December 10, 2011

Walk of Fame star for Mala?

Alaska's fight for a star on the Hollywood Walk of Fame

By Alex DeMarbanSupporters of an Alaska Native movie star who became a sensation during Hollywood's Golden Age are hatching plans to get the Inupiat actor his own star on the Walk of Fame.

It won't happen easily for the late Ray Mala, the tall, chiseled performer from the Northwest Alaska village of Candle who died in 1952 at the age of 46.
And:There just aren't many Native Americans, if any. Jay Silverheels, who played Tonto in the Lone Ranger, was the closest Martinez could find on Friday. He's listed as Mohawk Indian, but he's from Canada. One reason for the lack of Native Americans? "There's not a lot of Native American actors out there, but we're happy to consider them if people apply," Martinez said.

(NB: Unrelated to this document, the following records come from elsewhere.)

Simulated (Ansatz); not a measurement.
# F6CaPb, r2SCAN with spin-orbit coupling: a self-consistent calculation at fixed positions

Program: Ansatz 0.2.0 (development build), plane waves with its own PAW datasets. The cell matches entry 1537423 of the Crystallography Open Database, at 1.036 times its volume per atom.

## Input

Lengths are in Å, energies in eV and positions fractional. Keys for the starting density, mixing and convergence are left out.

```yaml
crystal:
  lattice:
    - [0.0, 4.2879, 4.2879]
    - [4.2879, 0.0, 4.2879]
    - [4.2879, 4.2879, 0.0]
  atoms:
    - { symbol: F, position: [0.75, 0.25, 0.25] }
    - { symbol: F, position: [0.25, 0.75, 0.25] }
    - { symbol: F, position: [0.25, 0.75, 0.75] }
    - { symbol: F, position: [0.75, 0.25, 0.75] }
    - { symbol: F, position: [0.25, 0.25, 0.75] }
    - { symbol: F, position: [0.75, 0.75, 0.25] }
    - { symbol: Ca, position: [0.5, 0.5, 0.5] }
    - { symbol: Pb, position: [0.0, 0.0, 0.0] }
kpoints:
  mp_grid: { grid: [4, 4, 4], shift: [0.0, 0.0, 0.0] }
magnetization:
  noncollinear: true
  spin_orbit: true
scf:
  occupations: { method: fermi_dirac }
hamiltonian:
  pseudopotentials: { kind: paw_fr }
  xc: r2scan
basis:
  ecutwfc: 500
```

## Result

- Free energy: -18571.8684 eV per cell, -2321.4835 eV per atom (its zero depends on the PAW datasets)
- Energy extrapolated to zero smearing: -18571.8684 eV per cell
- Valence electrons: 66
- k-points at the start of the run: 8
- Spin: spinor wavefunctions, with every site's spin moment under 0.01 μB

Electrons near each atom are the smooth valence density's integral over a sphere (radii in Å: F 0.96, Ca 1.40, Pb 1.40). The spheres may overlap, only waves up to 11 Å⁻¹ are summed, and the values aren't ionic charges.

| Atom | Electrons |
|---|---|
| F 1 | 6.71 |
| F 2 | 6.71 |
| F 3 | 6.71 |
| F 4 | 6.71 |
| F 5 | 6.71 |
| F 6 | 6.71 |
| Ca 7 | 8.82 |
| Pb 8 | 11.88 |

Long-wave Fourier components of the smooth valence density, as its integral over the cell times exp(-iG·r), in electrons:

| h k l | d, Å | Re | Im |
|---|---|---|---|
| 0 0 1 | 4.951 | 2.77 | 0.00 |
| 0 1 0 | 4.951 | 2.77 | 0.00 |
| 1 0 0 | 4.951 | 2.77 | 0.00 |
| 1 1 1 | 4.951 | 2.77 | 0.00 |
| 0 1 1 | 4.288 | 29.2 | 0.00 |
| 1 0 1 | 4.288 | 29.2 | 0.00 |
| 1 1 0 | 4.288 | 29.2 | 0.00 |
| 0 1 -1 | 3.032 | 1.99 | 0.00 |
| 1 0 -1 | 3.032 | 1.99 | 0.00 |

That's exactly what author Lael Morgan's doing. She learned about Ray Mala in the early 1970s as she traveled to more than 200 villages writing articles for Alaska magazine. In Northwest Alaska homes, she kept seeing his handsome black-and-white mug on the walls. "I thought, 'Boy, I have to meet him. Then they said, 'That's Cousin Ray.' I out found he'd been dead since 1952," she said.

She learned that Mala became a big movie star and cameraman beginning in the 1920s after leaving Candle at the age of 13. He was known as Ray Wise in his youth, but eventually changed his last name. After meeting moviemakers in Nome, he filmed the last musher coming into that community during the famous serum run to stop a diphtheria epidemic. He sent the work to filmmakers and that helped launch his movie career, said his grandson, Ted Mala Jr., who's working with Morgan on the effort to get his grandfather a Hollywood star.

After making his way to Hollywood, Ray Mala became the first non-White leading actor. He was the real deal, an Eskimo who spoke Inupiaq and knew how to hunt. In 1933 at the age of 27, he appeared in Eskimo, shot by MGM in the Alaska village of Teller and dubbed "the biggest picture ever made." The movie won the first Oscar for film editing and even made waves in Europe, where it was dubbed Mala the Magnificent.
And:The effort to get a star for Mala fizzled in Round I this summer. Morgan, Mala Jr. and others had applied to the Hollywood Chamber of Commerce. But the chamber's Walk of Fame Committee turned down the application.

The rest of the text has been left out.